A large part of my work is on the web, and this involves working with React and Node primarily. With the rise of serverless architecture and my new favourite stack (Jamstack), I work on building fast, efficient and easy to maintain websites for clients using modern tools like Gatsby and NextJS. Have you heard of Redwood? If you have development requirements - get in touch, I specialise in architecting solutions for smaller businesses that save you time and money.
Here is some of my previous work
Sign Me In Here
Sign Me In Here is a small SAAS project to help venues partake in the NHS Track and Trace program. It provides them with a form builder, unique urls, QR codes, automatically generated posters and a dashboard to check if people have succesfully signed in when they arrive.
Designed and built by me, Sign Me In Here is a serverless application built using React, Firebase, Next JS, Vercel and Stripe.
Prose is a personal project that I picked up during lockdown. Having always been a little disappointed with the writing experience on most note-taking platforms, I wanted to build something that embodied my prefered writing experience. It is an incredibly clean writing experience designed to get out of the users' way and let them write distraction-free. As well as being able to share documents publically and privately, users can easily connect to their own CMS or use it as an API to deploy their own static sites from the content they write. Publishing your writing has never been a more pleasant and smooth experience.
It is an electron application, with a NextJS web interface and uses serverless MongoDB and Digital Ocean to manage user data and assets. It is currently under development.
A London List
After working with a client on their freelance portfolio, they asked if I could assist with another project they were getting up and running. A London List is a collection of wondrous places in the UK capital helping people pick incredible spots for drinks, dinner, coffee or anything else in between.
Designing and building this more significant Jamstack site involved transitioning data from Notion tables (when will they release their API!) into Airtable and then using GraphQL to connect to GatsbyJS. Instead of launching as an app, I suggested we opt for PWA allowing 99% of the functionality and massively reducing the cost. Modern PWAs are fully installable on a users phone (Andriod and IOS) from the browser. This is an ongoing project future development and improvements are being planned.
Good Good Giving
Good Good Giving is a charity website that lets you enter to win experience by buying tickets. Users can register, sign in, add items to cart, create orders, checkout with Stripe. Along with a large number of admin functions (view orders, users, winners, picking winners, etc.). Further, it used Prismic CMS to add different experiences to the site and control the information displayed on the pages.
This was entirely a Jamstack website creating some exciting challenges interfacing with APIs and managing user authentication. Further, the website was built for a client as part of a team allowing it to be completed quicker.
I was subcontracted by an agency to build a modern Jamstack website for their client, Kontor. They had put together designs and had a clear vision of how the end-user would interact with it. My job was to bring their vision to reality, and I worked closely with their designer to do just that.
It involved timing animations and experiences in fitting with the grand vision beyond simple PSD files. They wanted the user to have a specific feeling when scrolling down the page.

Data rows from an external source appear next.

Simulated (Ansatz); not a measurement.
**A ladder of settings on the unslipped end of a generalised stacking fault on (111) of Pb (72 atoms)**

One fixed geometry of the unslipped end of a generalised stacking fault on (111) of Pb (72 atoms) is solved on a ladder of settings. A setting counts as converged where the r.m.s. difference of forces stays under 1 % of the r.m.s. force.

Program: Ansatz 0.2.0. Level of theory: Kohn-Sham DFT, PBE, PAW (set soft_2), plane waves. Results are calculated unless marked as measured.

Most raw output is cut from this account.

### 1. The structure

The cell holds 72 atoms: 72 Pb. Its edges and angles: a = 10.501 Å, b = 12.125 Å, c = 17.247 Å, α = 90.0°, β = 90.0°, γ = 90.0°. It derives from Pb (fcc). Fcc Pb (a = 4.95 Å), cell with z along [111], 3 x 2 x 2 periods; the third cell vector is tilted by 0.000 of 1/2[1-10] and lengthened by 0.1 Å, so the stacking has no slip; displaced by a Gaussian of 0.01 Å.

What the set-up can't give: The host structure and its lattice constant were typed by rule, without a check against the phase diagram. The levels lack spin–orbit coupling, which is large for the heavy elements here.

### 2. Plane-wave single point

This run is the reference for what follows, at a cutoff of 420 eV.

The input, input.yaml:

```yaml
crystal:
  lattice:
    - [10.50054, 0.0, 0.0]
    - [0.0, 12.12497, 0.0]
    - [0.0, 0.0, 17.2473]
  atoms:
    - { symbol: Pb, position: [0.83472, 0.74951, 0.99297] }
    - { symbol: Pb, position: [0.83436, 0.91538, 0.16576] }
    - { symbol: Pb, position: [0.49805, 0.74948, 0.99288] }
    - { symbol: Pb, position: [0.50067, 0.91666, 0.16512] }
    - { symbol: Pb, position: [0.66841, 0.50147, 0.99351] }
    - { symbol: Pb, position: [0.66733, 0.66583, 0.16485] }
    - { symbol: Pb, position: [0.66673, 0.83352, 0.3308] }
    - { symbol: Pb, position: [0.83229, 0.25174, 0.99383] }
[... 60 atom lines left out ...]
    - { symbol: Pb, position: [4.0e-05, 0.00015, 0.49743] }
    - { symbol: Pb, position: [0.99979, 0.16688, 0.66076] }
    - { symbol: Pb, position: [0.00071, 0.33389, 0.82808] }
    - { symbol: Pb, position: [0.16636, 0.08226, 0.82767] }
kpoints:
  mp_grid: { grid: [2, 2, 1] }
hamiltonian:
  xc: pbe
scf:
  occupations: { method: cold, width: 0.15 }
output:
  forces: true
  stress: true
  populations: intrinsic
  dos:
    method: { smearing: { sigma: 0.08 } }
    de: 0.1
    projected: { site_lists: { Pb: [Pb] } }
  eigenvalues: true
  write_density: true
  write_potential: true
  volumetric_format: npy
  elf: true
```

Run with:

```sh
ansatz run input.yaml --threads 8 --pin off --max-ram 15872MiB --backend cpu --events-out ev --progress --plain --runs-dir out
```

Wiserfunding is a fintech startup specialising in SME credit risk analysis. I was bought in to redevelop their old Wordpress site into a state of the art stack (Jamstack) and redesign it from the ground up. They had a meagre lighthouse score on their website would take 3-4secs to load on fast internet giving large room for improvement.
While they only required a static site in principle, they wanted a few features that led to me opting to use GatsbyJS and the Netlify CMS to make it editable and maintainable. This resulted in creating a blog like component (for research papers), these link to an email provider allowing a form to automatically trigger an email with the appropriate document. The more advanced functions were achieved using lambda functions to call external APIs along with custom form validation for their multiple signup funnels.
Currikula was a react based frontend project that used a graphlql Apollo server in the backend to bring together a series of APIs, some 3rd party but most in-house. It was an essay writing platform with features such as projects, text-editing, grammar suggestions, bespoke feedback on your writing (Inner Text), grade calculation, plagiarism checker, plus many more.
The writing part had a unique design that allowed users to get access to the information they needed when they needed it. For example, accessing notes that they had written (on the platform) without leaving their draft. If they wanted everything to get out the way, they could easily collapse the panel and just focus solely on the writing, an experience that was inspired by Medium. It also had a unique referencing structure and method of implementation. I wrote an internal library that made the process of creating citations far more natural and provided a live view of the final reference to the student.
I was architect and lead developer of the project, producing a vast majority of the code and features myself, but working selectively with freelancers (when funding allowed).
Inner Text is an NLP API I developed to provide analysis of text-based content. Its primary focus was on the student essay market and used mathematically definable rules to assess content and make suggestions on improvements in 26 distinct areas. It also correlated essay statistics and could determine the content subject utilising an algorithm and a series of internally curated word lists.
It used a series of different regexes I designed to pull bibliographical and reference data from the text to provide an understanding of the resources students had used to write their drafts. This data was intended to provide information for a later research phase API that could then give accurate feedback on the most useful resources across a breadth of topic areas.
While many Speed Reader extensions exist, Currikula's version has a content reducer based on the page rank algorithm initially developed by Google. So not only does it allow you to reduce the time taken to read things by up to 60% on average, it reduces the content you were reading to only the most critical aspects.
This Chrome extension was designed to help people engage with the text on their browser. Often reading on a screen can cause strain on the eyes, and most of the time, this is not perceptible. This problem is particularly prevalent for those suffering from Dyslexia (which affects around 10% of the United Kingdom and me).
It has features such as reading out loud, content chunking (determining what content to process) and contrast altering.